Playbook allows you to create a Detection Playbook, which itself consists of individual plays. These plays are fully self-contained and describe the different aspects around the particular detection strategy.

Workflow

All of these analysis tools work together to provide efficient and comprehensive analysis capabilities. For example, here’s one potential workflow:

  • Go to the Alerts page and review any unacknowledged alerts.

  • Review Dashboards for anything that looks suspicious.

  • Once you’ve found something that you want to investigate, you might want to pivot to Hunt to expand your search and look for additional logs relating to the source and destination IP addresses.

  • If any of those alerts or logs look interesting, you might want to pivot to PCAP to review the full packet capture for the entire stream.

  • Depending on what you see in the stream, you might want to send it to CyberChef for further analysis and decoding.

  • Escalate alerts and logs to Cases and document any observables. Pivot to Hunt to cast a wider net for those observables.

  • Develop a play in Playbook that will automatically alert on observables moving forward and update your coverage in ATT&CK Navigator.

  • If you have the Elastic Agent deployed, then you might want to search for additional host logs or run live queries against your endpoints using osquery.
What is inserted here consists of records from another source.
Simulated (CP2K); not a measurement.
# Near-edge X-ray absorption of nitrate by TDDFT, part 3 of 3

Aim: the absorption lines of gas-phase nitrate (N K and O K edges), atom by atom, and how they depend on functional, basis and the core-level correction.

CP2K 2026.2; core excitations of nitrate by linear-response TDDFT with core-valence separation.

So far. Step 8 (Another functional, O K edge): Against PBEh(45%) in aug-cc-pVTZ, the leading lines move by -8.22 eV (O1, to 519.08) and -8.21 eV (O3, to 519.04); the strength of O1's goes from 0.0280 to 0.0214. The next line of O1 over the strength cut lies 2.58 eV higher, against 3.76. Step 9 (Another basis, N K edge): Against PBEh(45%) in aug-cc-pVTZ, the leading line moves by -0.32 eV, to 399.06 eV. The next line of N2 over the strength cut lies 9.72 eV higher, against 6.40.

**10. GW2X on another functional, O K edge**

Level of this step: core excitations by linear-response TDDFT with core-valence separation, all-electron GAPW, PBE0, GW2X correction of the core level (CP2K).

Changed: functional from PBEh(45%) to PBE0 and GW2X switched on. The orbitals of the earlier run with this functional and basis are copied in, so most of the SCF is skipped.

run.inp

  • Finally, return to Cases and document the entire investigation and close the case.

Deployment Scenarios

Analysts around the world are using Security Onion today for many different architectures. The Security Onion Setup wizard allows you to easily configure the best deployment scenario to suit your needs.

Conclusion

After you install Security Onion, you will have comprehensive network and host visibility for your enterprise. Our analyst tools will enable you to use all of that data to detect intruders more quickly and paint a more complete picture of what they’re doing in your environment. Get ready to peel back the layers of your enterprise and make your adversaries cry!